Gabbard and Yang were the big winners — on Drudge, at least.

Presidential candidate Andrew Yang puts his hands up in a shrugging gesture during the Democratic debate.
Presidential candidate Andrew Yang puts his hands up in a shrugging gesture during the Democratic debate.
Andrew Yang gestures during the Democratic debate on June 27, 2019.
Drew Angerer/Getty Images

If you watched Wednesday and Thursday’s Democrat debates, you perhaps came away thinking Elizabeth Warren, Kamala Harris, Julián Castro, and/or Bernie Sanders’s ideas were among the big winners. But if you didn’t watch and later logged on to the Drudge Report to get caught up, you’d come away with some very different conclusions.

Online trolls worked, with apparent success, to skew post-Democratic debate online polls in favor of dark-horse candidates such as Tulsi Gabbard and Andrew Yang — and in a number of instances, major news outlets took the bait.

Gabbard won a Drudge Report poll conducted after Wednesday’s debate by nearly a 3-1 margin over the second-place finisher, Elizabeth Warren. NBC’s Ben Collins and Ben Popken reported that the result was fueled by posters on 4chan, an online forum known for racism and misogyny, who linked to a number of online polls, including Drudge, and asked fellow users to “GIVE HER YOUR POWER.”

Trolls were up to similar shenanigans last night, according to Ali Breland of Mother Jones. Despite speaking less than any other candidate on stage, Yang — with help from the 4chan message board /pol/ — won the Drudge poll by a more than 2-1 margin over second-place finisher Marianne Williamson, a fellow dark horse who mainly made an impression thanks to her unusual brand of endearing bizarreness.

Yang’s Drudge poll victory came in spite of his admission on Twitter that he didn’t think the debate went particularly well for him — a contrast that says something about how meaningful the poll is.

Online polls are vulnerable to manipulation, including single users voting numerous times for the same person. But they can create a perception that a candidate is hot. This is something the Trump campaign understood back in 2015 and 2016, when Trump’s longtime personal lawyer and fixer, Michael Cohen, agreed to pay a firm to rig a number of online polls in Trump’s favor, including one from Drudge. (The firm in question, RedFinch Solutions LLC, later claimed Cohen stiffed them.)
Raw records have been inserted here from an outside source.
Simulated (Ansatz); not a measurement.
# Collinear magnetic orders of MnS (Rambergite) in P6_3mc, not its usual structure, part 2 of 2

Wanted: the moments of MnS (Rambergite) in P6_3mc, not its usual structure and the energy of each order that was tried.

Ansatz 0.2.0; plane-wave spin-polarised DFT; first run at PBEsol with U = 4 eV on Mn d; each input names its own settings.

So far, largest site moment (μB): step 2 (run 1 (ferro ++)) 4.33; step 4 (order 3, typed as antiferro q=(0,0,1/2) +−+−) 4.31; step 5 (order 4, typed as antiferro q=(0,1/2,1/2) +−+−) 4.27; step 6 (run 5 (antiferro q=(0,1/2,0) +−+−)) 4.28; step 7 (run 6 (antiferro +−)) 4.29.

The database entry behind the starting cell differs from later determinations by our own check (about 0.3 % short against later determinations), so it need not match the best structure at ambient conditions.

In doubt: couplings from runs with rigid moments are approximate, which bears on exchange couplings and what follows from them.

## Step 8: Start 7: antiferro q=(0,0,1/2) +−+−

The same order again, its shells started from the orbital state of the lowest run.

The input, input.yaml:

It’s no secret that online polls are unscientific, but the goal is to create buzz around a certain candidate. Lo and behold, a number of major media outlets — including Washington Examiner, The Hill, Daily Mail, Breitbart, and Daily Caller — credulously reported on the “victories” by Gabbard and Yang. Tucker Carlson had Gabbard on his Fox News show on Thursday and introduced her by touting that she was “the most searched name online” on Wednesday night — another metric prone to manipulation by trolls — and noted that she “won a number of online polls.”

Alluding to the disconnect between the fact that she spoke less than most of the other candidates onstage on Wednesday but performed well in online polls, Gabbard claimed her treatment during the debate was evidence of “clear bias” — music to the ears of those hoping to sow discord in the democratic process.

Winning online polls can be helpful — to a point

Headlines touting victories in online polls are obviously useful for candidates like Gabbard and Yang, as they can use them to fundraise and create a perception that there’s grassroots buzz around their campaigns.

But online polls will not in and of themselves keep candidates on the debate stage. While the criteria to qualify for the next Democratic debates, set to be held July 30 and 31 in Michigan, is the same as the ones that were just completed — hitting at least 1 percent support in three different polls, raising money from at least 65,000 unique donors across a number of states — the bar will be raised come the third round of debates in September.

As my colleague Andrew Prokop explained:

First, the polling threshold for inclusion will be raised to 2 percent, in at least four polls between June 28 and August 28.

Second, and even more worryingly for much of the field, candidates would also need 130,000 unique donors to qualify (with at least 400 donors each in 20 states). Meaning they can no longer get in through polling alone, as seven candidates seem likely to do for the first debate. And even those who already reached the 65,000-donor level would have to rake in a lot more support.

Will Gabbard and Yang make the cut? Polls show their support hovering somewhere in the 1-2 percent range, so it’ll likely be close.

Winning polls like Drudge’s can’t hurt their causes. But ultimately, those victories are only meaningful if they translate to fundraising and support that goes beyond 4chan.